Inventing Myself As A Jew
By Peter Margolis
In mid-July 1976 after several years of adventures that will never appear on my CV, I hitch-hiked from the west coast to visit my parents in New York State. Along the way, I was stranded for a day on a stretch of Interstate 20 in Arizona that passes through the Navajo reservation. From my perch by the highway I could see the Navajo in the distance in the shimmering desert heat.
Here, I thought, is a group of people who conceive of themselves as a nation, who possess a tradition (whatever it may be), and who have their land. Perhaps the Entebbe raid a couple weeks earlier had awakened in me some subliminal Jewish identity.
In any event, I realized that I, too, belong to a nation that possess tradition (whatever it may be) and land.
On the spot, I decided to move to Israel.

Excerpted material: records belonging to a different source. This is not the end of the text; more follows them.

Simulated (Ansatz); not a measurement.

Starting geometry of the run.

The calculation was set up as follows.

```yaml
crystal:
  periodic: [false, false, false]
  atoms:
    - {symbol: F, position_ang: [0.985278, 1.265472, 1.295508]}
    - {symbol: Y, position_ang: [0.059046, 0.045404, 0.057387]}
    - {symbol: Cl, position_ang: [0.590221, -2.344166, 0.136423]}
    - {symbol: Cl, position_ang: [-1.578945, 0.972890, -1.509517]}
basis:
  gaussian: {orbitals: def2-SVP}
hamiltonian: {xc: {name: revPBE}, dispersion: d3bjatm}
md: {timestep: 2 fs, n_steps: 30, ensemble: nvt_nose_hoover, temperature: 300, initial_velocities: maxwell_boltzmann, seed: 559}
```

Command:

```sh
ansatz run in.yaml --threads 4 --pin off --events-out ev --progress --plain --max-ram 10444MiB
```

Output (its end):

Minutes later, a car stopped and gave me a ride all the way to the east coast. Back in my little town, I proceeded to synthesize a rather patchy Jewish identity to make up for the Jewish education I never had. I read everything I could find on Israel, Zionism, and Judaism, signed up for an intensive Hebrew language work-study ulpan at Kibbutz Gesher in the Jordan Valley, and saved for my airplane ticket.
As an introduction to Judaism, I found a copy of What Is a Jew? by Morris Kertzer. I recall thinking: "These people are into everything I'm into!" A quotation in that book was taken from “Where We Can Find God” in the Reconstructionist Sabbath Prayer Book:
God, where shall I find Thee, Whose glory fills the universe? Behold I find Thee
Wherever the mind is free to follow its own bent,
Wherever words come out from the depths of truth, Wherever tireless striving stretches its arms towards perfection,
Wherever men struggle for freedom and right,
Wherever the scientist toils to unbare the secrets of nature, Wherever the poet strings pearls of beauty in lyric lines, Wherever glorious deeds are done.
Having read Hindu writings during my sojourn in the counterculture, I was enchanted to discover that the prayer had been translated into Hebrew and English from a poem by Rabindranath Tagore.
In Hadassah magazine I read of a wizened Jewish tailor, eyes streaming, kissing the deck gun of an Israeli missile ship participating in the American Bicentennial flotilla in New York harbor. This image filled me with great wonder. (I later met a member of that ship’s crew who described a similar sense of wonder.)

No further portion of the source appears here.